About metal backend yes its cool and all but m1 gpu is still not worth using for most modern DL models as training would be just too slow even inference can be slow compared to a lot cheaper nvidia devices -> for example top performance on python TF metal

ResNet50 M1 Max 32c 128bs 140 img/sec

3090 basic fine tuned Pytorch -> 2584 img/sec

18.5x diff and its still small model in terms of size.

In price of one apple device i can get 1.5x 3090 even using current prices and 2.5 in terms of using MSRP.

Maybe in next few years they can catch up if NVidia dose not improve by much :confused:

Still if we are going for highly optimized metal backend its already over for most of the Deep Learning community as CUDA is a name of the game for almost everyone outside Google and TPU.

Could you run the NVIDIA GPU in Python TensorFlow as well? Different frameworks might have different performance. Also, try ensuring that the NVIDIA GPU runs in 32-bit IEEE single precision instead of TF32 or BF16. Apple's backend might be underutilizing the GPU, so a more direct comparison would determine why there's such a massive difference.

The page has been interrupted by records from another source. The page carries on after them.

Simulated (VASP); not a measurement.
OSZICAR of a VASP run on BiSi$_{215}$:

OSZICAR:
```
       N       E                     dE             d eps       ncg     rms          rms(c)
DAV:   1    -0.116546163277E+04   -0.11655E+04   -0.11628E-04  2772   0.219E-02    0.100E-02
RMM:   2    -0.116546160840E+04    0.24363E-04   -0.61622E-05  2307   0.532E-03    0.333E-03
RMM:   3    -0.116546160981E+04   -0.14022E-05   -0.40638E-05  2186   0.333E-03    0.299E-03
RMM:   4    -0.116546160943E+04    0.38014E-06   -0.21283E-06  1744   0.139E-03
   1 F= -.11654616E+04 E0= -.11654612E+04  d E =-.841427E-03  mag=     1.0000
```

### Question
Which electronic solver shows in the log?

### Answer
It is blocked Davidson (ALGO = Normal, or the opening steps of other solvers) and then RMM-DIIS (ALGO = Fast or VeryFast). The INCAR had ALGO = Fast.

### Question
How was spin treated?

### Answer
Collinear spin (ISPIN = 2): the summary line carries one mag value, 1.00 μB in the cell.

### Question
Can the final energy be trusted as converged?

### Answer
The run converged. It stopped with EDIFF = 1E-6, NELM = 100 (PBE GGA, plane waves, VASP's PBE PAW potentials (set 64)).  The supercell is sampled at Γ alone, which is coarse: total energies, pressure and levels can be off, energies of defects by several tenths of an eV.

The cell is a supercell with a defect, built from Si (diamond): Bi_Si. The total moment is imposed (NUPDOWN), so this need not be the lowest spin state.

In theory, running the test how I described above will change the performance to a factor of 2.5 to 3.5.

I mean we should compared real performance not some imaginary peak as TF32 is always used if possible in pytorch i can confirme its TF32. (Float 16 have even higher performance ofc)

There is some repo about comparing max tuned TF-metal to untuned TF GitHub - tlkh/tf-metal-experiments at pythonrepo.com you can compare results there .

I'm trying to figure out if there's a problem with MPS that I can solve in the S4TF backend. The GitHub repository might not have given the two GPUs an accurate comparison (there could be other factors they didn't realize were affecting performance), which makes it difficult for me to draw conclusions for the purpose of optimization.

@philipturner Would you mind moving this discussion to the Related Projects forum? We'd like to keep this thread focused on autodiff. Thanks!

Sorry for spam guys feel free to move my posts to some other discussion topic :stuck_out_tongue:

@rxwei I have one question, is there some timeline for adding autodiff into stable release swift version (5.7 maybe?) or its still too early to tell?

We are working on that right now. Stable autodiff is a requirement before we take any action to resurrect S4TF. There are plenty of bugs, but it should be fixed in a month or two when I start devoting time to the effort.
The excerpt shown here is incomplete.